Tuesday, July 02, 2013

Little Round Top


When I was eleven years old studying Gettysburg, I instinctively zoomed in on the second day - July 2, 1863 -- for special attention.  

Today is the 150th anniversary of that second day.

The field names have stuck with me permanently ever since I was that kid, names like the Sickles' Salient, the Peach Orchard, the Wheatfield, Houck's Ridge, Devil's Den, Plum Run and the Valley of Death, the Trostle Farm, the charge of the First Minnesota -- all of them. 

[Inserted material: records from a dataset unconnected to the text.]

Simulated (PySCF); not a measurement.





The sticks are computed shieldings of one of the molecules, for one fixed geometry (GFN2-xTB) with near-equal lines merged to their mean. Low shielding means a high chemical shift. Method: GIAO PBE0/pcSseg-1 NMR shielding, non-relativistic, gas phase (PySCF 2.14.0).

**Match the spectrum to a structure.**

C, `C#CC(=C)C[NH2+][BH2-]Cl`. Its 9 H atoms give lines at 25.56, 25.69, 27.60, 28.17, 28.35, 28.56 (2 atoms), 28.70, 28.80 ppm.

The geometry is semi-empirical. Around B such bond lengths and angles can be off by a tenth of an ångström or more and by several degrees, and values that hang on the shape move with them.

Once upon another time, I was early by one night in rendezvousing with extended family converging on Gettysburg for a wedding, so that very same night I made my way up Little Round Top by foot -- in the pitch dark -- and slept in a rock crevice beneath the statue of Union Brigadier General Gouverneur K. Warren formerly of the Corps of Topographical Engineers, until about dawn the next morning.

An eerie experience, as you can probably imagine. Lots of strange rustling noises like those made by restless birds and, perhaps, wandering souls of the dead. 

Today's Rune: Journey.  

4 comments:

Charles Gramlich said...

What a battle it was. Microcosm of the whole war.

Luma Rosa said...

Hi, Erik!
Some memories are for the good, others are evil. The certainty we have is that they were good when they hit with nostalgia.
Happy day!
Beijus,

Erik Donald France said...

Cheers, y;all -- thankx for the comments. True, Charles, and true, Luma ~!

Johnny Yen said...

Visiting the Gettysburg battlefield is on my "bucket list." I would love to do two things: to stand where Chamberlain's troops defended Little Round Top, and to walk the path the Confederate troops took trying vainly to defeat those troops. The American Civil War was extraordinarily brutal because, as always, the commanders were fighting the last war; they hadn't caught up with the technology. This problem hasn't gone away in subsequent wars.